Beth Ford’s first job paid $2 an hour. Early in the morning, she climbed on the school bus to go detassel corn, joining other kids in Sioux City, Iowa, who did it as a summer job.
“Back then, two dollars an hour, that was real money,” Ford tells CNN’s Poppy Harlow in the latest episode of Boss Files.
Now, as the first female CEO of Land O’Lakes — and the first openly gay female CEO in the Fortune 500 list of largest US companies — Ford remembers a conversation with her mother years ago that taught her that “while we may not have everything, we have enough, and given what we have, much was expected of us.”
“She said, ‘Do you understand what is expected of you? Do you understand how much you have? Don’t disappoint,’ and I was like, ‘I’ve gotta work hard to not disappoint,’” Ford says.
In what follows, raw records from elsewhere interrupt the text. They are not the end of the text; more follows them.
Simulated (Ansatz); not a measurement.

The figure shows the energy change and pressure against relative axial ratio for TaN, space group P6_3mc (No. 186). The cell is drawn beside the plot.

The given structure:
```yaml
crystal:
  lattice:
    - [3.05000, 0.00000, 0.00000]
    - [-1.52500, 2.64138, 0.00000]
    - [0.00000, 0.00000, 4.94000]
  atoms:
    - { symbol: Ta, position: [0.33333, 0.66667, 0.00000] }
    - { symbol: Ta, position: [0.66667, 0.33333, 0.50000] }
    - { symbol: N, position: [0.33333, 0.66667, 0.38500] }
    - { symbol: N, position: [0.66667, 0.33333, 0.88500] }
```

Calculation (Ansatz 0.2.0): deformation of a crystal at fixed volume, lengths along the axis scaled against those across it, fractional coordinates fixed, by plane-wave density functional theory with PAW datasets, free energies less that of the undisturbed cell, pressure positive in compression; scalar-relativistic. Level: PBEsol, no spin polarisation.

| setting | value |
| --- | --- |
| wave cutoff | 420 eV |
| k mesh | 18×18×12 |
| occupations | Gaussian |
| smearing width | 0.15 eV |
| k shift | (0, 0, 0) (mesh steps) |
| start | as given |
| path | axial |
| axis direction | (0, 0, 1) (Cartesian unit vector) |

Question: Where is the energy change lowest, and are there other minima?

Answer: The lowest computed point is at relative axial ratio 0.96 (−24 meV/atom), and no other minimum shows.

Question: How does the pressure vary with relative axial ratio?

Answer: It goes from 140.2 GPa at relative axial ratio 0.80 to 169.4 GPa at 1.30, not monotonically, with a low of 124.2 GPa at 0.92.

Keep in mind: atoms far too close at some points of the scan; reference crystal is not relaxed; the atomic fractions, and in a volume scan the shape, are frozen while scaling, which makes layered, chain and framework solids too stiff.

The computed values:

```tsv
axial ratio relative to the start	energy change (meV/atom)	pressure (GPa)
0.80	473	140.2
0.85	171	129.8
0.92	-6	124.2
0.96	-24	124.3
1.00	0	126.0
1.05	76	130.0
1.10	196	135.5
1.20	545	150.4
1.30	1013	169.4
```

Ford has a vision for Land O’Lakes. She wants to transform people’s perceptions of the butter and cream company and refocus attention on the efforts it’s making in the ag-tech space.
“My vision is to continue to invest in technology,” she says. “You have to have agility. E-commerce and e-business and technology is disrupting all industries, including agriculture, and there’s an opportunity when you have an insight-driven, technology-focused company, as I believe Land O’ Lakes is.”
In July, the United States slapped tariffs on $34 billion worth of Chinese imports, a move China called the beginning of “the biggest trade war in economic history.” In response, China imposed tariffs on billions of dollars worth of US exports, including cotton, dairy and soybeans.
“Grain farmers, growers, and producers across the US are all affected by the uncertainty churning around trade negotiations and retaliatory tariffs,” Ford says. “Export market access is critical to these farmers and the agriculture industry and we’re seeing a slowdown due to uncertainty in the trade environment.”
Ford says she’s spoken with soybean farmers and others concerned with the tariff politics.
“What I would tell you is that our farmer members are supportive in understanding that the administration is trying to do something on intellectual property theft,” she says. “They want to make sure that they have appropriate trade agreements, and I think that they’re supportive.”
More than anything else, she says, these farmers need resolution and clarity — quickly.
“Time is critical,” she says. “So then what’s the most important thing the administration can do? They can move with speed and resolve these trade issues and resolve those tariff issues.”
When the announcement about Ford’s promotion to CEO went out, the press release celebrated her achievements, but it made no special mention of an important “first” in Fortune 500 history.
With Ford’s promotion, she became the first openly gay female CEO to lead a Fortune 500 company.
In the months since, she’s heard from people about how much that “first” has meant to them.
“People have come up to me and said, ‘Thank you,’” she says. “And it’s not just the LGBTQ community, it is just people in their normal life saying, ‘Thank you for being your authentic self and encouraging others to do that.’”
Ford says she’s never faced discrimination in her career, but she’s definitely considered its potential impact on herself and her family.
“I had made deliberate decisions for some places where I felt as though it may not be as friendly,” she says. “I said, ‘The job looks great. You’re a wonderful leader. I can’t be here because I don’t think this will be great. My spouse is a woman, and I have a daughter.”
Thinking about the dwindling percentage of female CEOs in the Fortune 500, she says progress can’t be truly made until the overall number of women leaders increases — something that she sees as “a shared responsibility” for management teams and their talent development programs.
On that path to the C-suite, she calls back to an important lesson, yet again from her mother: “Beth, if you want something, ask for it.”
“You expect you’re going to be recognized because you’ve done the hard work, and that isn’t actually how it always happens,” Ford says.